Transnet's National Ports Authority (NPA), which runs SA's eight ports, has asked for a 14.4% tariff hike for the 2014/15 financial year, a figure more than double its request last year.
Transnet seeks 14.4% hike in port tariffs

South African port charges are among the highest in the world and have been blamed for eroding the competitiveness of exports.

A recent study published by the Port Regulator of SA found tariffs for the port of Durban to be 874% above the global average for containers. If the government's R1bn port tariff rebate is taken into consideration, that drops to 721%.

According to the NPA, the requested tariff increase, which is more than double the rate of inflation, would be used to fund its extensive capital investment plans. But a portion of the increase could come from a savings fund, potentially lessening the effect on business.

The excessive tariff increase margin credit (ETIMC), a mechanism designed to prevent excessive future yearly tariff increases, could come into play. Higher tariffs had been expected by both the NPA and the regulator because of Transnet's investment drive.

The ports authority has asked the regulator to release R454m of the ETIMC's provisions. This means that it is seeking an average overall tariff adjustment of 8.5%. The facility has a balance of R900m.

Hike of 5.4% rejected

Last years' application for a 5.4% increase was rejected by the regulator, which decided instead that tariffs should drop.

The regulator's decision was in line with government's commitment to providing rebates to exporters of manufactured goods. This includes car manufacturers that have previously complained about prohibitive port charges.

Container export tariffs were cut 43.2%, container imports 14.3%, and vehicle export tariffs 21.1%.

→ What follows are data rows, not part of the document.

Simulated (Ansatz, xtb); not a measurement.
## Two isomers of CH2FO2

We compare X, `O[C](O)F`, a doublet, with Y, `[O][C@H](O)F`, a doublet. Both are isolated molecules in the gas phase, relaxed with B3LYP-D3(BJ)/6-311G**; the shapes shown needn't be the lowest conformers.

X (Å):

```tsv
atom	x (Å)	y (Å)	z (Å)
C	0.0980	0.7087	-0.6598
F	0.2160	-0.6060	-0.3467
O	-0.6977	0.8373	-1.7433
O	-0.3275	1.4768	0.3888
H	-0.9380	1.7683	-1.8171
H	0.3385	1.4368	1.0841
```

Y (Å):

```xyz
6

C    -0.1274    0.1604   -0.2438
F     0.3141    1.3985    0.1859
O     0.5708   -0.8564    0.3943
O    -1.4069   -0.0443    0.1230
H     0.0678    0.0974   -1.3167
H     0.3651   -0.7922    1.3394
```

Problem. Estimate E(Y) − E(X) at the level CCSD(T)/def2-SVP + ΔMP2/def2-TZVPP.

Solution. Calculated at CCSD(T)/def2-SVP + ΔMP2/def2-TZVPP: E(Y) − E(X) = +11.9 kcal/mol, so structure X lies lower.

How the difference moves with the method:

National Association of Automobile Manufacturers of SA (Naamsa) executive manager Norman Lamprecht said logistics was a major constraint for car manufacturers. The industry was responsible for 12.1% of SA's exports and 16.3% of its imports. But Lamprecht said Naamsa had established a good relationship with Transnet that had led to collaboration on a number of fronts.

Exports by the motor industry amounted to R86.9bn last year against imports of US$136.1bn. Car manufacturers are due to benefit from Transnet's move to restructure tariffs to favour value-added and agricultural goods.

Yet there is growing concern over implications of a tariff rise for exporters. A source in the steel export industry said the proposed increase joined a growing list of rocketing administered prices, making it increasingly difficult for local companies to compete abroad.

He also said South African firms could not pass price increases on to their customers if they still wanted to remain internationally competitive.

But the NPA said the 8.5% increase was consistent with what it had previously asked for. In its previous tariff application, it said that an 8.5% a year increase between next year and 2018 would sustain the organisation during its capital investment drive.